I think there are some members of the adoption industry who are unwilling to tell this truth through fear of the damage it will do to recruitment of adopters. My view is increasingly that if people are put off by a few truths, they are unlikely to be cut out for adopting. We need people to go in with their eyes open, because discovering you can’t do it or it isn’t quite what you thought it would be once you’re already in, causes irreparable damage to all parties.
I don’t mean to point fingers – to some extent there will always be unknowns. There is the unavoidable disparity between understanding something in theory and experiencing it in practise. There is the unpredictable impact of moving a child from foster care to their forever home and all the additional losses that come with that. There is the unavoidable risk of relying solely on the information that is provided to you.
Risk cannot be fully mitigated in adoption.
However, I truly believe there will always be people who are willing to take these risks; people who won’t see the risks but the possibilities. Those people, they are the ones who are needed.
Everything in life is a risk isn’t it? Conceiving and given birth is riddled with risk but we tend to err on the positive when we talk about those. Riding motorbikes is risky. Buying shares is risky. Extreme sports are risky. Debts are risky. Crossing the road is not without risk.
We decide where to put our risk; when to roll our dice. We choose which risks are the ones we want to take. Which ones feel like calculated risks and which are a risk too far. I am one of the most risk-averse people you could meet. I wouldn’t roll my dice on debt or drugs or bungee-jumping or extreme-anything. In truth I’m hyper-aware of risk, worrying far too much about terrorism, planes falling out of the sky or getting squished on the motorway. But I took the risk of adoption. I informed myself so it was a calculated risk. I embraced everything about the idea of it, risks and all, because, for me, I believed it would be worth it. I believed it would be more than its risk. And it has been. So much more.
Adoption has been life-changing for us, in every way. Big Bear has become a brother through adoption. He has grown stronger and more self-assured because of adoption. He was always going to be a kind and empathetic young man but adoption has made him even more aware of others – the ways in which they might struggle, the ways in which he has the power to change outcomes for them through his words and actions and the ways other people’s lives might differ from ours. He’s very emotionally astute for a nine year old and I think adoption has played its role in that.
For Grizzly and I there is the obvious impact: we have gained another son. A son who drives us up the wall at times, who has found buttons we didn’t even know we had and pushed them, then pushed them again. A son whom we love entirely, just as he is. A son who we are immensely proud of and who brings each one of us joy, every single day. A son who is the funniest, kindest, most determined young man you could wish for.

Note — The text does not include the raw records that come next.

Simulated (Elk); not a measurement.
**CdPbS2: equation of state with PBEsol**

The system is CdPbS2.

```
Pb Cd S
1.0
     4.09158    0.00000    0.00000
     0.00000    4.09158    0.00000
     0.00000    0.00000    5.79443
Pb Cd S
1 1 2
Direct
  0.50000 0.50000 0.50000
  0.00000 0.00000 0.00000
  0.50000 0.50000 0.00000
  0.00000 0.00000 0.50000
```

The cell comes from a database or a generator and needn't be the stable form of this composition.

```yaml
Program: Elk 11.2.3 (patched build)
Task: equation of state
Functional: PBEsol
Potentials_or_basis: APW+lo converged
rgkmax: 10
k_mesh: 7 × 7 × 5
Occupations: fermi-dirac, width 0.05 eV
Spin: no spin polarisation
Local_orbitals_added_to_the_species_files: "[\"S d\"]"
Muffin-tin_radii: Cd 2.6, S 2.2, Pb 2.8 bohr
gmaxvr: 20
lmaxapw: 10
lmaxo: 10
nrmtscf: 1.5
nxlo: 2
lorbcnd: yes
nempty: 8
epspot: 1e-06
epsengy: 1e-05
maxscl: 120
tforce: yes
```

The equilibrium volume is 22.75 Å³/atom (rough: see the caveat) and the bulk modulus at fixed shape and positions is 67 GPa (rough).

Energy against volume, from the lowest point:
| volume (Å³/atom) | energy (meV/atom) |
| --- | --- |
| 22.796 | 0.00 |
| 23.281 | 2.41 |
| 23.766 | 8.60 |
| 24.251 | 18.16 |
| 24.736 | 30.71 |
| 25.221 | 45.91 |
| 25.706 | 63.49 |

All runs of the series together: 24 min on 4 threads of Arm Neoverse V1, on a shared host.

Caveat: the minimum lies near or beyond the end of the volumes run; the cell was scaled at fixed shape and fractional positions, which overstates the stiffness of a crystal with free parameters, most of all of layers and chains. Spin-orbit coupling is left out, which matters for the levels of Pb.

Adoption has completed our family. It has brought our parents another grandchild; my brother another nephew.
For me, adoption has taken my career in new directions. It has led me to writing.
And as for Little Bear himself, it’s kind of hard to quantify. I don’t want to perpetuate the myth that adopters are like superheroes, saving children from a lesser life. There are no capes or bulging thigh muscles here and we don’t wear our pants on top of our clothes too often. There is no heroism in losing your temper or the natural mess of our daily lives. But it is possible to think about Little Bear’s starting point and the ways in which being adopted have undeniably changed his trajectory. He has gone from being a three and a half year old functioning at a 16 month level to a keen, enquiring and capable 6 year old. He has gone from attending a special educational needs nursery to literacy, passing through and leaving behind the lowest group in his mainstream class. Expectations for his future have gone from zero/ worrying to certainty he will succeed in a field of his choosing.
Adoption means Little Bear aches for his birth siblings. It means he has a lot of questions and we don’t always have the answers. It means he sometimes feels different and wonders where he belongs.
Adoption has given Little Bear stability, safety, self-belief and certainty. It’s given him a forever home and a family who will fight wolves empty-handed for him, if necessary.
Adoption has been life-changing for us all.
I can’t tell you to do it and I can’t tell you not to do it. It’s your risk.
If you think you can do it, do your research. Know the type of risk you are considering; arm yourself with knowledge.
I can tell you this: you cannot do it alone. You can be a single adopter, of course, but you need your people for the days when you don’t feel well or when your little darling has driven you three times around the bend. You need an adoption agency with proper, robust, actual post-adoption support for the times when only a reassuring, experienced professional will cut it. You need to acquaint yourself with self-care; what works for you, how much and how you will know when you need it, because adoption relies fully on you being okay.
Adoption is not the right route to parenthood for everybody. But if you like your risks with a high likelihood of progress, satisfaction and pride, it could well be the route for you.